By Adina Moloman
Sources: WSJ; Reuters; Sandler, Travis & Rosenberg Trade Report
Mexico and Brazil signed in 2012 a vehicle trade agreement, which limits the automotive trade between Mexico and Brazil under an annual quota system. The agreement expired on March 18th, 2015. Since Brazil has refused to sign a free-trade agreement because of its current vehicle trade deficit with Mexico, the two countries got to a new understanding of extending the agreement for another four years. The differences between the old and the new agreement are the quotas and the percentage of regional value content requirements for the auto parts trade; the amount included in the new agreement is lower than that of the outgoing one. The new deal is handling an initial amount of $1.56 billion. The agreed scheme for the next four years plans to increase that initial amount by 3% every 12 months, rising to $1.6 billion in the 2016-2017 period; then to $1.65 billion in 2017-2018; and to $1.7 billion in the 2018- 2019 period.
The same agreement referring to the trade in light-duty motor vehicles and auto parts was signed by Mexico also with Argentina.
The auto parts trade, which includes the spare parts, too, was also reviewed. The new requirement concerning the auto parts is stipulating a 35 percent regional value content requirement and the obligation to reach 40 percent by 2019. The previous agreement stipulated a 50 percent regional value content requirement or the auto parts have had to meet the tariff shift requirement. This year, most auto parts are only subject to a regional value content requirement of 18 to 20 percent. Products like steering wheels, seat belts and shock absorbers are subject to a 20 or 30 percent regional value content requirement until 2017. Spare parts will have to meet the 35 percent regional value content requirement.
Brazil registered last year an automotive trade deficit with Mexico of $1.69 billion. The automotive Sector manufacturing in Mexico is in its peek and has flourished in the last ten years.

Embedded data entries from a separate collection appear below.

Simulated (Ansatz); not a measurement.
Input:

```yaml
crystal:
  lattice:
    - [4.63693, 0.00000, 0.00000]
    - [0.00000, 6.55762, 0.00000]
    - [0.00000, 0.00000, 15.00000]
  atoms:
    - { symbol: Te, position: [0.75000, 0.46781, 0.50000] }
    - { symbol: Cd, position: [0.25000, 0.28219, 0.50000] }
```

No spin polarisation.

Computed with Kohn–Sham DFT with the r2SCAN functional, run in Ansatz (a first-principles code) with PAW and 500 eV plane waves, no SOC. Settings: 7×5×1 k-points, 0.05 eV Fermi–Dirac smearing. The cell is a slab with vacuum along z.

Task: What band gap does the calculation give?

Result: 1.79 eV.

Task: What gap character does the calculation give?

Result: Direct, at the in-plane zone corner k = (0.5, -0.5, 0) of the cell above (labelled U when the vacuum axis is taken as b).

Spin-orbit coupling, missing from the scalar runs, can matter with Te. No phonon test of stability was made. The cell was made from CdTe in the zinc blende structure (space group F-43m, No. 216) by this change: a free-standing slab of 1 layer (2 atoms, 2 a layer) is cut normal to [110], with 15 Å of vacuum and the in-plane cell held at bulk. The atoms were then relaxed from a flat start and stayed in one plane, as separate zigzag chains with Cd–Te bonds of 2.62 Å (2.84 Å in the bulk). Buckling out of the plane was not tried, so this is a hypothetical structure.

Brazil is the first auto trade partner of Mexico in Latin America but in volume the units exported to Brazil are less than 5% of the vehicles exported to US and Canada in North America. In fact, Mexico exported around 11,000 vehicles in the first two month of this year, compared with nearly 355,000 vehicles exported to the U.S. and Canada. Mexican vehicle exports to Brazil are loosing 15% this year compared with 2014 and down by almost 60% to Argentina. On the other hand Mexican vehicle exports to the U.S. were up nearly 12% and to Canada by 36%.